1

I'm implementing a grouped search in Solr. I'm looking for a way of summing one field and sort the results by this sum. With the following data example I hope it will be clearer.

{
  [
    {
      "id" : 1,
      "parent_id" : 22,
      "valueToBeSummed": 3
    },
    {
      "id" : 2,
      "parent_id" : 22,
      "valueToBeSummed": 1
    },
    {
      "id" : 3,
      "parent_id" : 33,
      "valueToBeSummed": 1
    },
    {
      "id" : 4,
      "parent_id" : 5,
      "valueToBeSummed": 21
    }
  ]
}

If the search is made over this data I'd like to obtain

{
  [
    {
      "numFound": 1,
      "summedValue" : 21,
      "parent_id" : 5
    },
    {
      "numFound": 2,
      "summedValue" : 4,
      "parent_id" : 22
    },
    {
      "numFound": 1,
      "summedValue" : 1,
      "parent_id" : 33
    }
  ]
}

Do you have any advice on this ?

Emilio Borraz
  • 516
  • 3
  • 17
  • The facet functions are the solution for my issue, with this I'm able to sort my results on a calculated value (sum) by group, facet results have pagination. – Emilio Borraz Jul 12 '15 at 17:24

3 Answers3

3

Solr 5.1+ (and 5.3) introduces Solr Facet functions to solve this exact issue.

From Yonik's introduction of the feature:

$ curl http://localhost:8983/solr/query -d 'q=*:*&
 json.facet={
   categories:{
     type : terms,
     field : cat,
     sort : "x desc",   // can also use sort:{x:desc}
     facet:{
       x : "avg(price)",
       y : "sum(price)"
     }
   }
 }
'

So the suggestion would be to upgrade to the newest version of Solr (the most recent version is currently 5.2.1, be advised that some of the syntax that's on the above link will be landed in 5.3 - the current release target).

MatsLindh
  • 49,529
  • 4
  • 53
  • 84
0

So you want to group your results on the field parent_id and inside each group you want to sum up the fields valueToBeSummed and then you want to sort the entire results (the groups) by this new summedvalue field. That is a very interesting use case...
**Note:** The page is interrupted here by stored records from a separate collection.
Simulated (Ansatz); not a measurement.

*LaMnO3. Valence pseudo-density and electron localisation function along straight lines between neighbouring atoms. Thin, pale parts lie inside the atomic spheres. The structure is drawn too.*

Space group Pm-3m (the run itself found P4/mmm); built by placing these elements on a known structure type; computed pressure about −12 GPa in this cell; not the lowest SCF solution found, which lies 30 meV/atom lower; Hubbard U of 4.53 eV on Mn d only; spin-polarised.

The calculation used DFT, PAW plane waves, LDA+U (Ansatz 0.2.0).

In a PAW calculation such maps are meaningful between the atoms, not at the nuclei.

Unfortunately, I don't think there is a built in way of doing what you have asked.

There are function queries which you can use to sort, there is a group.func parameter also, but they will not do what you have asked.

Have you already indexed this data? Or are you still in the process of charting out how to store this data? If its the latter then one possible way would be to have a summedvalue field for each documents and calculate this as and when a document gets indexed. For example, given the sample documents in your question, the first document will be indexed as

{
  "id" : 1,
  "parent_id" : 22,
  "valueToBeSummed": 3
  "summedvalue": 3
  "timestamp": current-timestamp
},

Before indexing the second document id:2 with parent_id:22 you will run a solr query to get the last indexed document with parent_id:22

Solr Query q=parent_id:22&sort=timestamp desc&rows=1

and add the summedvalue of id:1 with valueToBeSummed of id:2 So the next document will be indexed as

{
  "id" : 2,
  "parent_id" : 22,
  "valueToBeSummed": 1
  "summedvalue": 4
  "timestamp": current-timestamp
}

and so on.

Once you have documents indexed this way, you can run a regular solr query with &group=true&group.field=parent_id&sort=summedValue.

Please do let us know how you decide to implement it. Like I said its a very interesting use case! :)

jay
  • 2,067
  • 2
  • 16
  • 31
  • I think I will have to implement something like you said, documents with the summed value, I will give feedback later this week -- thanks -- – Emilio Borraz Jul 08 '15 at 18:25
-1

You can add the below query

select?q=*:*&stats=true&stats.field={!tag=piv1 sum=true}valueToBeSummed&facet=true&facet.pivot={!stats=piv1 facet.sort=index}parent_id&wt=json&indent=true

You need to use Stats Component for the requirement. You can get more information here. The idea is first define on what you need to have stats on. Here it is valueToBeSummed, and then we need to group on parent_id. We use facet.pivot for this functionality.

Regarding sort, when we do grouping, the default sorting order is based on count in each group. We can define based on the value too. I have done this above using facet.sort=index. So it sorted on parent_id which is the one we used for grouping. But your requirement is to sort on valueToBeSummed which is different from the grouping attribute.

As of now not sure, if we can achieve that. But will look into it and let you know.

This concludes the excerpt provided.